Solved – Lasso regression solutions

lassoregression

In the ridge regression $\hat{\beta}^{ridge}=argmin\left \{ \frac{1}{2}\sum_{i=1}^{N}(y_i-\beta_0-\sum_{j=1}^{p}x_{ij}\beta_j)^2 +\lambda \sum_{j=1}^{p}\beta_j^2 \right \}$ the ridge regression solutions can be computed form $\hat{\beta}^{ridge}=(X^tX+\lambda I)^{-1}X^ty$

But for the lasso regression case: $\hat{\beta}^{lasso}=argmin\left \{ \frac{1}{2}\sum_{i=1}^{N}(y_i-\beta_0-\sum_{j=1}^{p}x_{ij}\beta_j)^2 +\lambda \sum_{j=1}^{p}|\beta_j| \right \}$
With which matrix form formula can I compute the lasso regression solutions? I looked in the Elements of statistical learning book and that wasn't anywhere, only the beta solutions for ridge.

Best Answer

With which matrix form formula can I compute the lasso regression solutions?

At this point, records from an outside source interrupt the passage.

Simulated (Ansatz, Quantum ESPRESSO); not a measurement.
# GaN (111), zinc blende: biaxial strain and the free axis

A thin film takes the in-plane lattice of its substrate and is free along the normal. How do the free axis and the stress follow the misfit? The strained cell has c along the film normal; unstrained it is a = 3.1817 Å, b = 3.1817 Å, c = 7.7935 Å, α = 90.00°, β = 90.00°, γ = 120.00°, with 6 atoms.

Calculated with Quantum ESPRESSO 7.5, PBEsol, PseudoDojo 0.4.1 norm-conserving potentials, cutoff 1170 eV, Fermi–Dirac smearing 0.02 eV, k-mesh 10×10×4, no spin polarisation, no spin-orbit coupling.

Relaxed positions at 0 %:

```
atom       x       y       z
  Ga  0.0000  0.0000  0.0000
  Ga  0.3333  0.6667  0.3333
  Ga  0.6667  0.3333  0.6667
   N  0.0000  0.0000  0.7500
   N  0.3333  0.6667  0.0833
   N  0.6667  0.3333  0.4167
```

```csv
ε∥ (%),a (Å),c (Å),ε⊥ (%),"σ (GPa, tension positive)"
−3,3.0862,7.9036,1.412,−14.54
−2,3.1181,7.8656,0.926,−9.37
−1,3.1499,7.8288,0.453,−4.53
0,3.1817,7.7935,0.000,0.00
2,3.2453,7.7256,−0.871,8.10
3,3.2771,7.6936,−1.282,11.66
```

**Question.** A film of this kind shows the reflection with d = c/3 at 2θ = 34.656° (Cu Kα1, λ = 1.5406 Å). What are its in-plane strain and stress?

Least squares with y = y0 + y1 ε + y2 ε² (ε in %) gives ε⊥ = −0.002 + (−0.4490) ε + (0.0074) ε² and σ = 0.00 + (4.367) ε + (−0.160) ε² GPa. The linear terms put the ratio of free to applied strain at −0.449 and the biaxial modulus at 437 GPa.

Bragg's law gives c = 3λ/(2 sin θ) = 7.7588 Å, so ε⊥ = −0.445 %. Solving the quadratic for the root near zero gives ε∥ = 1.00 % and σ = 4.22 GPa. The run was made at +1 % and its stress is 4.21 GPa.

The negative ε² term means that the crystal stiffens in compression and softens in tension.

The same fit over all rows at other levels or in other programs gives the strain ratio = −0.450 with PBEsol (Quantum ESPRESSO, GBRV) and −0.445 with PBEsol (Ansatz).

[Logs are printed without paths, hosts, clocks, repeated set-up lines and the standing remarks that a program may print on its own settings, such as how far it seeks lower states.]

As @Matthew Drury points out there is no closed form solution to the multivariate lasso problem. To understand why this is the case you must first familiarise yourself with the closed form solution to the univariate lasso problem which is derived here:


Univariate Lasso problem

Computing the subdifferential of the Lasso cost function and equating to zero to find the minimum:

\begin{aligned} \partial_{\theta_j} RSS^{lasso}(\theta) &= \partial_{\theta_j} RSS^{OLS}(\theta) + \partial_{\theta_j} \lambda || \theta ||_1 \\ 0 & = -\rho_j + \theta_j z_j + \partial_{\theta_j} \lambda || \theta_j || \\ 0 & = \begin{cases} -\rho_j + \theta_j z_j - \lambda & \text{if}\ \theta_j < 0 \\ [-\rho_j - \lambda ,-\rho_j + \lambda ] & \text{if}\ \theta_j = 0 \\ -\rho_j + \theta_j z_j + \lambda & \text{if}\ \theta_j > 0 \end{cases} \end{aligned}

For the second case we must ensure that the closed interval contains the zero so that $\theta_j = 0$ is a global minimum

\begin{aligned} 0 \in [-\rho_j - \lambda ,-\rho_j + \lambda ] \end{aligned}

Solving for $\theta_j$ gives:

\begin{aligned} \begin{cases} \theta_j = \frac{\rho_j + \lambda}{z_j} & \text{for} \ \rho_j < - \lambda \\ \theta_j = 0 & \text{for} \ - \lambda \leq \rho_j \leq \lambda \\ \theta_j = \frac{\rho_j - \lambda}{z_j} & \text{for} \ \rho_j > \lambda \end{cases} \end{aligned}

We recognize this as the soft thresholding function with a normalizing constant.

Multivariate Lasso problem

$$ min_{\theta} \ \frac{1}{2} \ || \mathbf{y - X \theta}||_2^2 + \lambda || \theta||_1$$

Taking the subdifferential and ensuring that the zero is contained in the closed interval (i.e. stationary conditions for global minimum) gives:

$$ 0 \in \mathbf{X^T(y - X \theta) + \partial (\lambda || \theta||_1)}$$

Re-arranging we get

$$ \mathbf{X^T(y - X\theta)} \in \lambda || \theta ||_1$$

Where $\theta$ appears on both sides of the equation. You can only solve this explicitely if $X^TX = I$ which means that $X$ is orthonormal, since you could then use the soft-thresolding function to write explicit solutions for each component in $\theta$